Sport

Kenny Archer: Managers missing out on framing the narrative - and explaining training

Kenny Archer

Kenny Archer

Kenny is the deputy sports editor and a Liverpool FC fan.

Everton manager Frank Lampard (right) outdid Newcastle United boss Eddie Howe recently, but the Toffees are still going through a very sticky patch.
Everton manager Frank Lampard (right) outdid Newcastle United boss Eddie Howe recently, but the Toffees are still going through a very sticky patch. Everton manager Frank Lampard (right) outdid Newcastle United boss Eddie Howe recently, but the Toffees are still going through a very sticky patch.

THE late Gerard Houllier once said that the most important 30 seconds in a manager's week are his post-match comments on TV.

The Frenchman was extremely intelligent, but that was a silly remark.

'Frame the narrative' all you like, it never changes results, certainly not of the match just gone, and rarely of the one to come.

Houllier had a point, of course, that managers could influence officiating in future games by complaining about 'controversial' decisions which went against their team, by implying that they don't get the penalties they deserve, or that their opponents get them too easily.

Yet the greatest managers know that their job is really about assembling good players, improving them in training, and sending them out with a system of play that suits them and which they understand and can implement effectively.

All the talk, chat, debate, discussion, arguments, and analysis are mere sound and fury, signifying nothing.

Shakespearean scholars will know that a few words earlier Macbeth says that 'It's a tale told by an idiot…'

Most managers are far from being idiots, of course. Most of them are pretty smart guys.

However, one wonders about the wisdom of the (current) Everton boss (at the time of writing) Frank Lampard throwing his players under the proverbial bus after their 4-0 FA Cup thrashing at Crystal Palace (which extended the club's trophy drought to 27 years).

Lampard had an expensive education, but he wouldn't have passed Management 101 when he literally questioned the testicular presence of his players, pondering: "There is only so much you can keep trying to butter someone up to get confidence. You're playing at the cut-throat end of football; this is the FA Cup quarter-finals.

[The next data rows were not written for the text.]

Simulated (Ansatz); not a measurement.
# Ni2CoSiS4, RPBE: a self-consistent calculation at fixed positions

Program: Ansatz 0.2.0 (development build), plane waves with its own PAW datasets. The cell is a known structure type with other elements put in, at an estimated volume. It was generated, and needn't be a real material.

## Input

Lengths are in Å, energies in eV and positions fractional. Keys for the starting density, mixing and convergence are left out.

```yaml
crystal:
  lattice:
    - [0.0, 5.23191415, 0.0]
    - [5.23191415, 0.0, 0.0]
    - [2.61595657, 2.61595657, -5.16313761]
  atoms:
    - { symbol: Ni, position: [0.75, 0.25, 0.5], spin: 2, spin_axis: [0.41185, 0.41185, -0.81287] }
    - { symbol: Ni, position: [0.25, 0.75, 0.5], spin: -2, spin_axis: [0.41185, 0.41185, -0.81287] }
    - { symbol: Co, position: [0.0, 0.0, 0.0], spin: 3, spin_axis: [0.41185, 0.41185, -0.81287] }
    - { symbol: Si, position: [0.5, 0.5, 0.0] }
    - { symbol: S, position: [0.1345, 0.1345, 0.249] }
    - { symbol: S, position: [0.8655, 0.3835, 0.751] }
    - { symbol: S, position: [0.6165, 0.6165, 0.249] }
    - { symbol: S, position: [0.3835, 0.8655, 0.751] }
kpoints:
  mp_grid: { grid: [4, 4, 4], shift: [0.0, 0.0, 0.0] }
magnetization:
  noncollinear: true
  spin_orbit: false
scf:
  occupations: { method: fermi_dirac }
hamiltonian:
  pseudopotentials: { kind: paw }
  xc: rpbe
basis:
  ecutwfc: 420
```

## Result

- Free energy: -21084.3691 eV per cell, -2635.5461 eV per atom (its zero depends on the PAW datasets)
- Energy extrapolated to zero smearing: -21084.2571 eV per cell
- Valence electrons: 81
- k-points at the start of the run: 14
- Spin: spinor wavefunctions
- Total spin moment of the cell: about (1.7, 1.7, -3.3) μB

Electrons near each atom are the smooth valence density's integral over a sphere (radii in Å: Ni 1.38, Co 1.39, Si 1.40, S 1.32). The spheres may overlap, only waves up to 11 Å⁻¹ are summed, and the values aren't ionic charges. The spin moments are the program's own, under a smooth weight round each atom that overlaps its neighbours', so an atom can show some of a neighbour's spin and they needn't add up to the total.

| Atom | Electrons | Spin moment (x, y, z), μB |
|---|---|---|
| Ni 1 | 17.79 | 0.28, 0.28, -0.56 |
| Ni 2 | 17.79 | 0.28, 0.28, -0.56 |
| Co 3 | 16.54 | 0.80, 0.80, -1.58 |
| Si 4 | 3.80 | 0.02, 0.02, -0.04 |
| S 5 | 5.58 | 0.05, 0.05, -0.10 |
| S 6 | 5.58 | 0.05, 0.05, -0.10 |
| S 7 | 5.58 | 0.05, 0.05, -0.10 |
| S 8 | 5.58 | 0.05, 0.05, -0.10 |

"If you haven't got the confidence to play, you can flip it and say: 'Have you got the bollocks to play?' Apologies, but that's the football term."

Lampard went on to pass the buck as quickly as he ever passed a ball, declaring: "It's a challenge because it's been there quite a long time before I got here. I don't have a magic wand to get inside people's heads and change the resilience across a whole squad. That's a work in progress."

Eddie Howe, who I've argued for years should have been the manager for Everton (or even Manchester United) to appoint, has shown the progress that can be made in his short time at Newcastle United.

Sure, Howe was given money to spend - but Lampard was allowed to bring in Donny van de Beek and Dele Alli, from Manchester United and Tottenham respectively. Those two midfielders were 'cup-tied' at the weekend, but they've hardly impressed for the Goodison club.

Nor has Lampard, with only two wins - and five losses - from seven league games in charge, when he's largely had striker Dominic Calvert-Lewin available again.

Yet plenty of pundits are still excusing 'Frank' while blaming his predecessor 'Benitez'; the main problem, of course, is a badly-run club.

Still, great managers, rarely, if ever, slate their players in public.

Frank Lampard is not a great manager.

Great managers don't need to slate their players in public.

Anyone with a titter of wit knows that what managers say in public can be very different from the words they utter in private.

The legendary Alex Ferguson infamously labelled most of his Aberdeen players - apart from centre-backs Willie Miller and Alex McLeish - "a disgrace" after the 1983 Scottish Cup Final. A game they won 1-0 against Rangers.

Years later he admitted that might have been aimed at demoralising the Ibrox men even further, showing how high the standards were at the Pittodrie.

Managers who publicly castigate their players after a loss are taking a much bigger risk, though.

Lampard might be attempting to provoke a positive response from Everton. Yet he may also have 'lost the dressing room'.

It certainly doesn't inspire confidence for him to admit that he's struggling 'to get inside people's heads and change the resilience across a whole squad.'

That surely has to be part of a top manager's skill-set.

In the GAA, I don't recall Mickey Harte ever criticising any of his players in public, no matter how bad the result. At most, he would attribute defeats to a collective failing of team and management.

Like many bosses he did, of course, blame the referee on occasions, although he usually had a legitimate gripe.

This column pointed out around a year ago that Ole Gunnar Solskjaer was a rarity because he was often honest in his post-match interviews, accepting that his team hadn't played well, admitting when officiating had favoured Manchester United, acknowledging that referees had a difficult job and couldn't get everything right, even with the help of technology.

Yet, as the pressure increased on him, he became like most of the rest: moaning about marginal decisions, quibbling over throw-ins a minute before a goal was scored, implying that referees were out to get them (even though Man Utd still get far more penalties and free kicks per foul than almost every other team).

The Gaelic Players Association's recent boycott of post-match interviews has been supported by most managers, as hard as that must be for some.

Many don't hold the media in high regard, but they do love the limelight.

Some managers are almost always interesting. I'll not name names in order not to offend the fragile egos of those who aren't listed but, readers, you know who they are.

Others, though, only speak to the media to further their own agenda.

There's a certain irony, though, that this GPA boycott has, probably inadvertently, targeted those who are really to blame for the expenses row: the managers.

No GAA player should be asked to train more than four times a week, but too many county boards won't stand up to those who dictate such a Stakhanovite effort from their squads.

When managers do talk again, it would be interesting to hear some of them explain how flogging players is in keeping with any belief in player welfare.

That would be worth 30 seconds of anyone's time.